That assumes that you have two separate disks with separate filesystems on them, and only
/ from one of them was mounted. Then you'll see which device it's being mounted from. Of course, the disk you mount the root filesystem from doesn't always correspond to the disk you booted from (think GELI-encrypted ZFS with unencrypted
/boot. If you have a RAID array across the two disks, or a ZFS pool across the two disks, then
/ refers to data on
both disks simultaneously; even though you only booted off one.
Once the BIOS has read the boot loader off a disk, and the loader has passed control over to the kernel, there's no way to know where the original boot blocks came from. (AFAIK, anyway.) The kernel doesn't care where it was loaded from, so it doesn't track it; it just tracks where the
/ filesystem is mounted from. Which is why you need to make sure you install the boot blocks / loader onto
every disk that you might boot from. Especially when using some kind of RAID (whether hardware, software, or ZFS).
There's nothing worse than have a 2-disk array where disk 0 dies, and there's no boot blocks/loader on disk 1.
Yeah, been there, done that, didn't get a t-shirt.
Required some fancy typing from the loader prompt of an mfsBSD USB stick.
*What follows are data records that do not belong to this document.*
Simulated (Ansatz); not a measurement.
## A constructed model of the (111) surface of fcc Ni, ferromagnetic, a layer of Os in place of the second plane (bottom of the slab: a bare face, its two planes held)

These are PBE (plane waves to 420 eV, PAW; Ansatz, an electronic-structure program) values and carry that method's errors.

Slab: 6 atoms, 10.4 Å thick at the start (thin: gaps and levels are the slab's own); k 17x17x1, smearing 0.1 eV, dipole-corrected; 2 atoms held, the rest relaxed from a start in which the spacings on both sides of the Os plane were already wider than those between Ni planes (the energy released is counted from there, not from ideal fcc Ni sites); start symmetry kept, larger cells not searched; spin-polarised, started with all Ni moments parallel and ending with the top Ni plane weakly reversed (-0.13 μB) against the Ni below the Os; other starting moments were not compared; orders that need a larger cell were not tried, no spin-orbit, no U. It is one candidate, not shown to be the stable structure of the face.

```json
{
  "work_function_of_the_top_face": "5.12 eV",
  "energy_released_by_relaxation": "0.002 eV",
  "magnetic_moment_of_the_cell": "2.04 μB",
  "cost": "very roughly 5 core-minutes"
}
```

If you're feeling masochistic, with fancy boot loaders like GRUB you can boot off disk 0, load a kernel off disk 1, and mount the root filesystem off disk 3. Good luck figuring that out from just looking at the output of the mount command.
Or boot off a floppy, to load a kernel off an MMC disk, to mount the root filesystem off a ZFS pool. Or load GRUB off the local disk, get a kernel off the network, and do even crazier things with filesystems from local and remote locations. (Yes, these are all things we've done at work at one time or another.)